“The US empire is on its last legs” and will never be able to regain its past glory, but it will not give up its global hegemony without a struggle, according to Dennis Etler, an American political analyst who has a decades-long interest in international affairs.
Former Republican congressman and presidential candidate Ron Paul has said that the American empire is teetering on the edge of collapse.
In his latest Ron Paul Liberty Report broadcast, the founder of the Ron Paul Institute for Peace and Prosperity, said that the signs of the collapse of the Empire are already there: Aggressive US foreign policy, self-destructive monetary policy that debases the currency and hides inflation, a monstrous national and individual debt load.
“Former Republican congressman and presidential candidate Ron Paul is one of the few American politicians who has a clear-headed understanding of the US economy and its foreign policy. The vast majority of politicians, of whatever party affiliation or political persuasion, blithely go about business as usual as if a little tinkering around the edges will solve the country’s systemic problems,” Professor Etler said.

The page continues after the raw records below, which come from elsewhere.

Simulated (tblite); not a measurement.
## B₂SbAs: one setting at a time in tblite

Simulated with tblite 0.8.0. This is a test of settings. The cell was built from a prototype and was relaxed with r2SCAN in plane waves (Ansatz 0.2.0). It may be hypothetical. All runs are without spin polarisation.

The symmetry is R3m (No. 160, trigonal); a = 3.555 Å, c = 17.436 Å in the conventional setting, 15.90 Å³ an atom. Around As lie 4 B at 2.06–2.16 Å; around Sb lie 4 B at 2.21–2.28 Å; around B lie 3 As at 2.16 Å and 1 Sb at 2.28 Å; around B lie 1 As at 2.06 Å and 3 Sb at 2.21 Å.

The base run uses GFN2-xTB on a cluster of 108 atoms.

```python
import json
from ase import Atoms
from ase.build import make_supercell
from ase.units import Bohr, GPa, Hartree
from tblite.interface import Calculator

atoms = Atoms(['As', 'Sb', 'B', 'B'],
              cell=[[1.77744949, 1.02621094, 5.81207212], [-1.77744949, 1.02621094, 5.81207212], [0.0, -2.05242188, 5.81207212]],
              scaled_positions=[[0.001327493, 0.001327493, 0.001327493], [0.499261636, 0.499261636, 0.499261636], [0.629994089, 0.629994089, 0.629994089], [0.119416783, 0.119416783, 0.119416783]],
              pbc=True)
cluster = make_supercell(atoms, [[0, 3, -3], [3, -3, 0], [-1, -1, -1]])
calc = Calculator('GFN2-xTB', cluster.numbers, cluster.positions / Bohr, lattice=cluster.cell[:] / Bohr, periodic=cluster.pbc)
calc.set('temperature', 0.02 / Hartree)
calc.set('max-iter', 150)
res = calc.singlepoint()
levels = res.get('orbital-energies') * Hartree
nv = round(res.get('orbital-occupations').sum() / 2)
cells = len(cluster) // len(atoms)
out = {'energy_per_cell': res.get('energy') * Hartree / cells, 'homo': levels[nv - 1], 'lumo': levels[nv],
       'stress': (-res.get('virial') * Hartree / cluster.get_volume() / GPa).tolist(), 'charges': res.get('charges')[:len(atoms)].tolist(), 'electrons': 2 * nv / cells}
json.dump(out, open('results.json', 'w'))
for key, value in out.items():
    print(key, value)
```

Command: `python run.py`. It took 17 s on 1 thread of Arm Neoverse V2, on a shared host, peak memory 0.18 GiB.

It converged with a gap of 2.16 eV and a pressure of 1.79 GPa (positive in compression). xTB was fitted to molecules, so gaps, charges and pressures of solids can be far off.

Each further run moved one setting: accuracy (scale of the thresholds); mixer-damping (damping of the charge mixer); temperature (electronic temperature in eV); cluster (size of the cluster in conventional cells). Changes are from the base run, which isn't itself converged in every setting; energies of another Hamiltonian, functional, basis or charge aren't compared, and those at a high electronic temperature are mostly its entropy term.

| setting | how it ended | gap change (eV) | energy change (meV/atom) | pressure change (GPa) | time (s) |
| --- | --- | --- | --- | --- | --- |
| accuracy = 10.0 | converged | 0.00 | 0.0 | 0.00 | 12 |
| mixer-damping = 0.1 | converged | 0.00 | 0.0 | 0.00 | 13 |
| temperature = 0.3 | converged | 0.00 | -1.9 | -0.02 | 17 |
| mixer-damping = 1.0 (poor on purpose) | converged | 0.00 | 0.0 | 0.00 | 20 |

"The Republicans under the dictate of President Trump have abandoned all pretense to being fiscally conservative or ‘champions’ of the post-WW2 ‘free world’ imperium. Radio talk show host Rush Limbaugh has gone so far as to say, ‘Nobody is a fiscal conservative anymore. All this talk about concern for the deficit and the budget has been bogus.’ The problem with this rhetoric, as Ron Paul has so vehemently stated, is that in the long term deficit spending and the resulting national debt do matter, and it is foolish to think otherwise. The deficit is only possible by printing money and then selling bonds on the open market to finance it. Eventually, there won’t be enough buyers for the devalued currency, the US dollar will lose its cachet, and its reserve currency status will be threatened. Once that happens the latent inflation that has until now been masked will set in with a hyper-inflationary episode, as seen in Argentina and elsewhere, as a distinct possibility,” he noted.
“In terms of foreign policy, the Republicans under Trump have reverted to a pre-WW1 policy of gunboat diplomacy and brinkmanship. Bipartisan alliances forged after WW2 with Western democracies have been shunted aside for go it alone initiatives which lack the international support that previous administrations sought after. The result is an incoherent foreign policy that has alienated friend and foe alike,” he stated.
“The Democrats are the flip side of the same coin. Their social agenda is simply pandering to the demands of the struggling American people who are burdened with debt and insecurity. Household debt brought on by the lack of good-paying jobs and the need to borrow for housing, education, healthcare, childcare and eldercare burden the average middle-class American family to the point that many are teetering on the brink of bankruptcy or just barely keeping their heads above water. Without a deep structural change to the US economic and political systems, the Democrats will never be able to implement their pie in the sky social and economic agenda,” he observed.
|In terms of foreign policy, the Democrats, even the progressives within their midst, still adhere to a policy of American exceptionalism and indispensability. They continue to see the ‘American way’ as the only way on a one-way street of adherence to US dictates overseas. But, the US is no longer king of the hill and has to eventually learn to live with the fact that it doesn’t call the shots any longer,” he said.
“As Ron Paul has noted the US empire is on its last legs and will never be able to regain its previous glory, but it will not give up the ghost of global hegemony easily or quickly. The world is in for a long slog before the US recognizes its place as just one nation among many, no better nor worse than any other,” he concluded.